AbstractPrevious research has hypothesised that through the repetition of developmental movements cognitive and academic performance may be improved. However, the research on this topic is equivocal and further scrutiny of the role that movement training may play in academic achievement is warranted. Therefore, the purpose of this quasi-experimental, controlled, cross-over design study was to evaluate the efficacy of a school based movement intervention called ‘Fit to Read’ on improving the reading and mathematical performance of Year three primary school children (n = 31).
The study was conducted in two parts. Study one relates to results collected pre study cross-over, and study two relates to results collected post cross-over. For study one, children were randomly allocated to an experimental group (n = 15) to participate in a nine week, school based movement intervention (five days/week, 20mins per day), or a control group (n = 16) in order to continue with their daily routine. The ‘Fit to Read’ programme required participants to replicate developmental movement patterns usually observed in the first year of an infant’s life. The ‘Fit to Read’ programme consisted of three, three-week cycles. The first cycle targeted the tonic labyrinthine reflex, the second cycle targeted the asymmetrical tonic reflex, and the third targeted the symmetrical tonic neck reflex.
The reading and mathematical ability of all children (n = 31) was measured by means of a standardised group administered reading comprehension test (The Group Reading Test II, 6-14, NFER, Nelson, 2005) and a standardised mathematical test (Progress in Maths, NFER, Nelson, 2004), prior to the onset of the intervention, post-intervention and two weeks post-intervention. BMI was calculated for all participants (n = 31) along with habitual physical activity (HPA) via piezoelectric pedometers and included as covariates, given reports of their potential influence on academic and cognitive performance.
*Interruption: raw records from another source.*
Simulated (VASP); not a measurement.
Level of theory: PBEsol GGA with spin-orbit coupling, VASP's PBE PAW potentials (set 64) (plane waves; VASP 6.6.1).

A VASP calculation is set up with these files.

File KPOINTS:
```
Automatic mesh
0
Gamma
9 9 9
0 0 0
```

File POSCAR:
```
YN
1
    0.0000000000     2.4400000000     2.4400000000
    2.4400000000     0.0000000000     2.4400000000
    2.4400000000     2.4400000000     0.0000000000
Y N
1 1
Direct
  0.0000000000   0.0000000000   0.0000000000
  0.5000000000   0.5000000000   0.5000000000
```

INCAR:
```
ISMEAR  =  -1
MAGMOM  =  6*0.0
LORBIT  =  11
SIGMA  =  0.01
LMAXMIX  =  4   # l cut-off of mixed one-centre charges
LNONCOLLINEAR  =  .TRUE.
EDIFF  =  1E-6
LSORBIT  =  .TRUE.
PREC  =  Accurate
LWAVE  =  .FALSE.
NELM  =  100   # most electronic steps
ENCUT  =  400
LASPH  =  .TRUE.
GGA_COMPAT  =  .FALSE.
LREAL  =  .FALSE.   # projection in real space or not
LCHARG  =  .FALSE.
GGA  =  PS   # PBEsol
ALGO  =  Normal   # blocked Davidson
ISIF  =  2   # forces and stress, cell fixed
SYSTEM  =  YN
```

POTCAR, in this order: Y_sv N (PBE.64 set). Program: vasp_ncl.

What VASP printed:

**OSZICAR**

For study one, a main effect for time was found in relation to standardised reading scores, with deterioration exhibited in both the control and experimental groups’ performance. The mean standardised reading scores measured post-intervention were significantly lower than 9 baseline scores. In terms of mathematical achievement, a significant time by gender by group interaction, and significant gender by group interaction was reported. Participation in the ‘Fit to Read’ programme appeared to be detrimental to the boys’ (n = 8) mathematical progress, whilst moderate improvements were reported for the girls (n =7).
For study two, statistical analysis showed that participation in either the control (n = 15) or the experimental (n = 16) group did not differ significantly in terms of their impact on standardised reading scores. However, a significant main effect for gender was found for reading age, with the girls reported to exhibit gains six times greater than the boys. By two weeks post-intervention, these gains were not sustained as declines in reading age were reported for both the boys and girls. A significant main effect was found for both the boys’ and girls’ control group, yet the girl controls exhibited a more notable overall increase of approximately nine months in reading age. For study two, significant mathematical improvements were confined to the girls in the control group, with scores collected at two weeks post-intervention significantly higher than the preceding two assessments.
The findings show that the developmental movement intervention was not effective in improving reading and mathematical performance. Explanations for these results are presented, including a reflection of student disengagement, negative self-fulfilling prophecy and self-handicapping behaviours, taking into account the ethnically diverse and low socioeconomic status of the population under study.